Pinballs & Pathways: Overlooked AI Logistics Networks

How AI logistics can enable new applications in the way Shopify enabled online business

Mar 24, 2025

While the printing press was ultimately commoditized, the supporting infrastructure built around it has not been commoditized. Today, logistics companies such as Amazon, DoorDash, and Manna are opening up new possibilities such as delivery within hours or even minutes in the case of Manna’s ice cream delivery flights. Technological innovations enable continuous improvement in last-mile delivery speed, reliability, and security. New applications native to these innovations, such as local ghost kitchens or global e-commerce titan Shein, are unlocking significant value for customers.

The Logistics-Middleware Connection

In line with what happened to the printing press, a level of commoditization of AI foundation models already appears to be occurring. While it is interesting to follow the models’ technological “bake off”, where a new model lands on top seemingly every week, I find that the layers sitting on top of foundation models—middleware and applications— are overlooked and more interesting, respectively.

The middleware players of the AI stack offer a suite of complementary logistics services such as speedy, secure content distribution and, now, AI inference capabilities that allow models to run closer to users, reducing latency and improving performance. Smaller companies such as Cloudflare and Fastly compete with large players such as AWS and Microsoft Azure in this layer.

Daniel Kahneman & the Inference Pinball Machine

The recent shift towards inference compute is the latest signal of middleware platforms’ crucial enablement role for AI applications.

To provide some context, foundation models are pre-trained using expensive GPUs on massive datasets, resulting in a distilled file that encapsulates the learned knowledge. Post-training involves testing and refining the model, which also requires significant GPU training time and power expense. Both of these steps are typically performed in large, centralized data centers equipped with GPUs.

Inference, on the other hand, is better performed in smaller, decentralized data centers.
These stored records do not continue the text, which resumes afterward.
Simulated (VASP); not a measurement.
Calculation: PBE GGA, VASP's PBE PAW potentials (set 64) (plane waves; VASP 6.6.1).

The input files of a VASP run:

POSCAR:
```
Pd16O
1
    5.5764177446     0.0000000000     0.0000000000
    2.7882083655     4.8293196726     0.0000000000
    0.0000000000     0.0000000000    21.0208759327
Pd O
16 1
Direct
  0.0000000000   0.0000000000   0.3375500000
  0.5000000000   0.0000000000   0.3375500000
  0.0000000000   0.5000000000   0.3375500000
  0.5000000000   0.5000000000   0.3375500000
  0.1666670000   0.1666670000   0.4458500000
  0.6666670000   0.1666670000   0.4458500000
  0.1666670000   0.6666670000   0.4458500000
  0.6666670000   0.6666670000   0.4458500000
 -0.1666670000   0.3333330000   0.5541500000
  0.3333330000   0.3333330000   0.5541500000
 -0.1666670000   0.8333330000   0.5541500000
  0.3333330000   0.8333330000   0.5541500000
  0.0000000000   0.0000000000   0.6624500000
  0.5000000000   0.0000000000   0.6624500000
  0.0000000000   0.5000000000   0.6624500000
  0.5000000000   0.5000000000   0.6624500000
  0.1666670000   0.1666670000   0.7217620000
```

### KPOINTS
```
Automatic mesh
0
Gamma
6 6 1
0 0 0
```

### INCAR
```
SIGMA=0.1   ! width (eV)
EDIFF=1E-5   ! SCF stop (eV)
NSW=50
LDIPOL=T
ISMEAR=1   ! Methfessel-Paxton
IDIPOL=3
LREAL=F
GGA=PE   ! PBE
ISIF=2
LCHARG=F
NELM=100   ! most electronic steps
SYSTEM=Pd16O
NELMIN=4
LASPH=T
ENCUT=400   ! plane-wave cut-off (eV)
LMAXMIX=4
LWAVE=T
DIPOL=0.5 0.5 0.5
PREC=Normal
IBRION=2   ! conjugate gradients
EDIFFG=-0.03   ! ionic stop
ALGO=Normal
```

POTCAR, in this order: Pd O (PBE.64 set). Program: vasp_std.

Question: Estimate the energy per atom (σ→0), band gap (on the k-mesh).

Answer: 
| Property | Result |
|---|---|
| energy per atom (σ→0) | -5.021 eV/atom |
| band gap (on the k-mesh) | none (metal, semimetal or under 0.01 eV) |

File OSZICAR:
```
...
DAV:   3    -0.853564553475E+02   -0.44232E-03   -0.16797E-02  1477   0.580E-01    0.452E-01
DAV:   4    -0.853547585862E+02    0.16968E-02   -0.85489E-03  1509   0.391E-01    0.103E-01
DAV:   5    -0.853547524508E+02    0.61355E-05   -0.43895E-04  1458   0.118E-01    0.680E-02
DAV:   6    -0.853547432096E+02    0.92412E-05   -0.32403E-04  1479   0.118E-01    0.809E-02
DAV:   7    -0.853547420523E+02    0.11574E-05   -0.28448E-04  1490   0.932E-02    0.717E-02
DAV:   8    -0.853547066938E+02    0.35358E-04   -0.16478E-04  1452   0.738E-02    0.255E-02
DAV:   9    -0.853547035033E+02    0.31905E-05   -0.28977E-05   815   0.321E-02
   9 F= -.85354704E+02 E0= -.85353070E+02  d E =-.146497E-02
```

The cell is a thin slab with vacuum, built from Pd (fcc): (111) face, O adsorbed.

Unlike training, inference usage of GPUs represents the actual use of the model in the world where a user of the model sends in a prompt, the prompt bounces off of the model (think racquetball), and then the user receives a response. The bounce represents a single-shot, short burst of creative thinking which requires only a small amount of GPU inference time and power consumption. This is akin to the System 1 thinking described in Daniel Kahneman’s Thinking, Fast and Slow.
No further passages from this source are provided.